Codes / Standards
ASHRAE, IES seek to lighten energy use through changes to Standard 90.1
ATLANTA — Requirements to “lighten up” energy use and costs through fenestration, parking lot lighting and other proposed measures are being recommended for Standard 90.1.
ANSI/ASHRAE/IESNA Standard 90.1-2007, Energy Standard for Buildings Except Low-Rise Residential Buildings, provides minimum requirements for the energy-efficient design of buildings except low-rise residential buildings. Currently, 15 proposed addenda to the standard are open for public review.
“As the industry continues to call for buildings and systems that use less energy, the Standard 90.1 committee is striving to find ways to reduce energy uses and costs,” Mick Schwedler, chair of the Standard 90.1 committee, said. “The proposed changes not only reduce energy use but move the standard closer to the workplan goal of a 2010 standard with 30 percent energy cost savings compared to the 2004 standards.”

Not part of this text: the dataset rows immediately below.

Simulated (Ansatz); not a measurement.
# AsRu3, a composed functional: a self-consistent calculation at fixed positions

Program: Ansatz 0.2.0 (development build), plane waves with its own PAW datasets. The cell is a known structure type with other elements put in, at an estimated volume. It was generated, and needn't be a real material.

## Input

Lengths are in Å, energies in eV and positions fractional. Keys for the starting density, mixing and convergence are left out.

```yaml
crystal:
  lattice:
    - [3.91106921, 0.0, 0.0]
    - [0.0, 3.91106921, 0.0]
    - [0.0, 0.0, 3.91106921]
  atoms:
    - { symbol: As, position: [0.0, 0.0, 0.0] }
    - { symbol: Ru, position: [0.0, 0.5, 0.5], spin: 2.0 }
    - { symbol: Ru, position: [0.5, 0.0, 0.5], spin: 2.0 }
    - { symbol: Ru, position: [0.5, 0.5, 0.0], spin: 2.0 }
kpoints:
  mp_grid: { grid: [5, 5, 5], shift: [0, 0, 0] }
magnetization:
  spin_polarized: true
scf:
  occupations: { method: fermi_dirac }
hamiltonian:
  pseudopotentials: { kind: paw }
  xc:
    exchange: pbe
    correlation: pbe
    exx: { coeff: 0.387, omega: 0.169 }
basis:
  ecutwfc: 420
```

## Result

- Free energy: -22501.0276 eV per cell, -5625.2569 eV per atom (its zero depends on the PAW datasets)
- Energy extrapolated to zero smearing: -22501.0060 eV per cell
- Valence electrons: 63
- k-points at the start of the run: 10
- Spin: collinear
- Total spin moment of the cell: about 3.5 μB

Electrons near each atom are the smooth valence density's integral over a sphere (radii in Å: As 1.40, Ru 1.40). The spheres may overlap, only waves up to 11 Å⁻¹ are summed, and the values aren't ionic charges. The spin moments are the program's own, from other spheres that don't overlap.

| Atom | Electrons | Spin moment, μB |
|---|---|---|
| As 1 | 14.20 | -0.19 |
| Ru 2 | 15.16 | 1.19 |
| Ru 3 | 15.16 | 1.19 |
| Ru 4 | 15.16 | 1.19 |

Among the proposed addenda out for public comment is addendum cd, which would require active exterior control rather than just require the control capability; add bi-level control for general all-night applications, such as parking lots to reduce lighting when not needed; and add control for façade and landscaping lighting not needed after midnight.
Eric Richman, chair of the standard’s lighting subcommittee, noted that studies from the California Lighting Technology Center at the University of California at Davis found that control strategies reduce lighting energy use by significant amounts during night time hours. A study by Polytechnic State University showed that parking lot lighting operates in a low mode 68 percent of the time.
Additional information from a study by Navigant Consulting shows that parking lots account for 22 Twh out of a total 57 TWh used for outdoor lighting annually nationwide in the U.S. While this estimate includes all lit parking areas, the potential for energy savings in parking areas that are directly associated with specific building projects are significant and should be supported by the standard.
A second public review of proposed addendum bn would reduce solar loads by orienting the fenestration in more appropriate directions. Changed in response to comments during the first public review, this approach gives flexibility to building design teams to work with siting and fenestration and orientation as well as fenestration area to comply with the requirement.
Proposed addendum bb updates building envelope requirements for opaque elements, such as walls and rooms, and fenestration (windows and skylights). A number of changes were made in response to public comments during the first public review.
“I would like to thank all of those who met with the Standard 90.1 committee during our fall interim meetings for their candor, input and willingness to work toward an addendum that can reach consensus and save both energy and energy costs,” Schwedler said.